In the West we call it Orca, but this is no Orca.

This is a mythical beast, with the body of a carp and the face of a tiger. Ferocious, they say. Legend says it spouts water, ripples the ocean with waves and brings rain from the sky. This is no Orca.

This is a shachihoko, or shachi for short. And there’s one in downtown Phoenix.

A shachi in Phoenix / Photo by Sean Holstege

To understand how it got there, you must cast your mind back to medieval Japan and to a place called Himeji, a little less than 300 miles west of Tokyo.
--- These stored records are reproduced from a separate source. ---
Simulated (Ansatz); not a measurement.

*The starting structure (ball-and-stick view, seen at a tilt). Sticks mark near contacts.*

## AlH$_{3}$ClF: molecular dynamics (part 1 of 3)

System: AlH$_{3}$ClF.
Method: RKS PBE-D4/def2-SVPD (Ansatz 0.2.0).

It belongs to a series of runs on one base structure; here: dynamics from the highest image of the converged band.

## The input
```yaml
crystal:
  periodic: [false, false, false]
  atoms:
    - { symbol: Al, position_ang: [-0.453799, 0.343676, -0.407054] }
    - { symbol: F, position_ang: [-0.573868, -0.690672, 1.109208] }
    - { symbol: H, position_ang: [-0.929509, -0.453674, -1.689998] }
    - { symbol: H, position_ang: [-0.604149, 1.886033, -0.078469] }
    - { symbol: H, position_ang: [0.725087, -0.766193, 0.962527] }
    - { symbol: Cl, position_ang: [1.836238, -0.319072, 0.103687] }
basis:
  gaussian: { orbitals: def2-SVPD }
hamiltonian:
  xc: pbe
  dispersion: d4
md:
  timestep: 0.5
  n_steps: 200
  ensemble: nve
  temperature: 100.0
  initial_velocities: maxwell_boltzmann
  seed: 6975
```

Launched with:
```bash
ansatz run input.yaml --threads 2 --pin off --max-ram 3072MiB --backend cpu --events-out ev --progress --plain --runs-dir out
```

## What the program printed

It was 1600 and a great war raged to determine who would rule the ancient empire. That year warriors decided the matter in a climactic clash known as the Battle of Sekigahara. On the victorious side fought a warrior named Ikeda Terumasa. For his service, he was granted Himeji and it’s surrounding province.

He made the 300-year-old Himeji castle his stronghold and immediately set about expanding it. Nine years, and 25 million man-hours of labor later, he completed what became known as the White Heron Castle and, centuries later, as a World Heritage Site. The tiered castle was said to resemble the Heron, or ro.

Ro is the first link in the chain back to Phoenix and the magical fish-beast that lives there.

More about that later.

Because without the magic fish, there might be no White Heron Castle and no Himeji.

You see, the Japanese do not fear the ferocious fish. It’s not a monster. It’s a guardian. The Japanese say it wards off disasters and fires, so people decorate their roofs with them. Shachis watch over the White Heron Castle.

Himeji’s White Heron Castle / Photo by Jordi Marsol via Flickr

Lest this sound like a tall tale, fast forward to modern history. It was 1923 and an enormous earthquake, followed by a 40-foot tsunami and a 300-foot “fire tornado” devastated half of Tokyo. An estimated 140,000 people perished. The Imperial government thought about moving the capital to Himeji, which was largely unharmed. Worse followed.

Pearl Harbor brought war and war brought squadrons of B-24 Liberator bombers and the Liberators unleashed hell on Japan. Air raids destroyed half of Himeji. But the White Heron Castle survived the war.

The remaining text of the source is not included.